Approvals expected for first phase of Suffolk Downs redevelopment
The start of development at Suffolk Downs — perhaps including an Amazon headquarters campus at the East Boston site — is set to easily win city and state approvals this week.
The Boston Planning & Development Agency is scheduled to vote Thursday on two proposed office buildings, totaling 520,000 square feet, near Suffolk Downs Station on the MBTA’s Blue Line. In addition, the project is expected to win city zoning approval next week, and it has received a green light for accelerated environmental permitting from the state’s environmental secretary, Matthew A. Beaton.
A yes vote by the board of the BPDA — which nearly always approves projects it votes on — would clear the way for construction to begin this spring.
“We just need a tenant,” said Tom O’Brien, managing partner of HYM Investment Group, the developer.
One potential tenant — and the reason for the quick pace of permitting — is Seattle-based Amazon, which is scouting the nation for a place to build a massive second headquarters. Last month, the company named Boston as one of 20 places it might choose.

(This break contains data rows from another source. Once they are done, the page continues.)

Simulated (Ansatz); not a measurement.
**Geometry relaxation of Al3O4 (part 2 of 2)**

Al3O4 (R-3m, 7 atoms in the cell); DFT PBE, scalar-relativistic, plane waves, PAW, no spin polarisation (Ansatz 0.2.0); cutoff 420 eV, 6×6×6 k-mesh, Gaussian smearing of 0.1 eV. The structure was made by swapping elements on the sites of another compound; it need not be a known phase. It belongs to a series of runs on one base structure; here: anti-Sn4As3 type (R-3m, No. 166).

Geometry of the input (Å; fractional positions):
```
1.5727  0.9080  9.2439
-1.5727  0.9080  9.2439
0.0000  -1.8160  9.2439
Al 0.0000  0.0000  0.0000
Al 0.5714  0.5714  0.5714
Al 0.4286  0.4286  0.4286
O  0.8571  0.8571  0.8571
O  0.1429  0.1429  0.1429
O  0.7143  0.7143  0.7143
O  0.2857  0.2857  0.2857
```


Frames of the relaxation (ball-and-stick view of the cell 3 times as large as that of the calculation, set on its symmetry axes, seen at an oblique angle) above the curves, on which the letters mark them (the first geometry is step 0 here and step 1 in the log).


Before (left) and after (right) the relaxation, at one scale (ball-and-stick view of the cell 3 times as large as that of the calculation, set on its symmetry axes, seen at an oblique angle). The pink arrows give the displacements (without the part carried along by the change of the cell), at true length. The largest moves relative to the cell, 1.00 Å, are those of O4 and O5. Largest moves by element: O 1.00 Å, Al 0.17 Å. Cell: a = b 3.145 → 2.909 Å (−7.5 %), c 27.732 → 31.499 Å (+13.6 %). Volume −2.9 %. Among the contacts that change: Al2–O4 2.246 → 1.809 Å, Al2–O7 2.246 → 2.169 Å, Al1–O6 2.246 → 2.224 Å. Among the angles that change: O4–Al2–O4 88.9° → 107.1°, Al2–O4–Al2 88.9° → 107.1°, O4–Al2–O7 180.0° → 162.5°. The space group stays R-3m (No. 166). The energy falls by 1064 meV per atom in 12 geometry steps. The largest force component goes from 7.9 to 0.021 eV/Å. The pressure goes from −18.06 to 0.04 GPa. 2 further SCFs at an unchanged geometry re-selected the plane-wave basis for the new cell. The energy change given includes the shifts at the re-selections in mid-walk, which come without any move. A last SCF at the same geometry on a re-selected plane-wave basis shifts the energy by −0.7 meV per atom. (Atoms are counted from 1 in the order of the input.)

In their pitch to the retail giant, city officials circled Suffolk Downs as an ideal site, saying the former horseracing track is the one place in Boston where Amazon could build 8 million square feet of office space over the next two decades. That’s Amazon’s long-term plan, but it also has short-term needs: The company wants 500,000 square feet of office space it can move into by the end of 2019.
HYM filed detailed plans for the project with the BPDA two month ago and requested a quick environmental review at about the same time. If BPDA approval comes this week, it would be far faster than for most other comparably sized projects, though the broader 161-acre site — with dozens of buildings planned — probably faces several more months of review. city officials note. Likewise, the full site will undergo a standard environmental review.
“This is about setting down one single puzzle piece in a very large puzzle,” said Jonathan Greeley, the BPDA’s director of development review. “There’s a lot more to come.”
Both O’Brien and Greeley noted that HYM began talking with neighborhood groups about plans for Suffolk Downs well before Amazon’s coming to town became a possibility.
Comment letters filed last week with the BPDA generally supported the project, though a few residents said HYM should do more to provide affordable housing for residents at risk of being priced out of East Boston. Other critiques focused on the need to address rising sea levels, as well as transportation. Three East Boston elected officials asked that the project help fund a long-planned downtown connection between Bowdoin Station on the Blue Line and Charles/MGH Station on the Red Line — something that was included in Boston’s pitch for Amazon’s so-called HQ2.
If HQ2 goes elsewhere — to another site in Greater Boston or to another area — HYM could still build the two office buildings for someone else. But if “the company from Seattle” — as O’Brien repeatedly called Amazon at a zoning hearing Wednesday — wants to make its second home in Boston, ground can be broken for the Suffolk Downs project immediately.
“This thing is designed and ready to go,” O’Brien said. “We’ll see what happens.”